Details

Reviewers

des
markj

Commits

rG0e67c3f675ea: reap_kill_subtree_once(): reap_kill_proc_work() might drop proctree_lock
rGbe140717a0a4: procctl(PROC_REAP_KILL): use pgrp pg_killsx sx to sync with fork

Summary

PROC_REAP_KILL must guarantee that all reaper descendants are signalled.
In particular, it must ensure that forked but not yet fully linked
descendants cannot escape killing. Currently, proc_reap() fullfils the
guarantee by single-threading stopping the target process, which moves
the target to the userspace boundary, so the target cannot fork while
the signal is sent.

Single-threading has undesirable effect of sometimes terminating sleeps
with EINTR.

Since the time that the bug with PROC_REAP_KILL was fixed, we grow
the pg_killsx mechanism that is similarly used by the process group
signalling to ensure that no member of the process group escapes.
Reuse pg_killsx for PROC_REAP_KILL as well.

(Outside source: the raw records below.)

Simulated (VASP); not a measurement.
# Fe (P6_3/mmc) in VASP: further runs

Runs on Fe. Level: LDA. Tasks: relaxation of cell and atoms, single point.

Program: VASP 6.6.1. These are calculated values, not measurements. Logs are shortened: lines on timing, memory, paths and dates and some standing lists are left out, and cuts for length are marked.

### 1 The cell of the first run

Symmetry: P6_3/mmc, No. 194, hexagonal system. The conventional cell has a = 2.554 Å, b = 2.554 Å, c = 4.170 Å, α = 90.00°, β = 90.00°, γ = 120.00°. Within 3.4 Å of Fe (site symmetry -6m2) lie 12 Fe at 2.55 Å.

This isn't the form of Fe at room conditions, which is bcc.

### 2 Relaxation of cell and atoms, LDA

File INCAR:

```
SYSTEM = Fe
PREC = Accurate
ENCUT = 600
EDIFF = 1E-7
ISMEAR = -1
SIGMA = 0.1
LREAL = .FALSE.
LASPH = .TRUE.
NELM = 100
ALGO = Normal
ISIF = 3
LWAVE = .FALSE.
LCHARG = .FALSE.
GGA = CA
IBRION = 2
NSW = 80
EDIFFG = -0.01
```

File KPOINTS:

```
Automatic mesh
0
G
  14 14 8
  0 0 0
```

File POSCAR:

Besides the functional change of no longer causing spurious EINTR, not
single-threading the target means that we no longer need to delegate the
work to the taskqueue.

PR:     290844


reap_kill_subtree_once(): reap_kill_proc_work() might drop proctree_lock

Due to this, restart the iteration over the p_reapsiblings if the lock
was dropped.

Diff Detail

Repository

rG FreeBSD src repository

Lint

Lint Not Applicable

Unit

Tests Not Applicable

Event Timeline

kib created this revision.Sun, Feb 15, 11:16 AM

Herald added subscribers: olce, imp. · View Herald TranscriptSun, Feb 15, 11:16 AM

kib requested review of this revision.Sun, Feb 15, 11:16 AM

kib added a subscriber: pho.Sun, Feb 15, 12:28 PM

Simplify more: no need to single-thread itself, pg_killsx should be enough there as well.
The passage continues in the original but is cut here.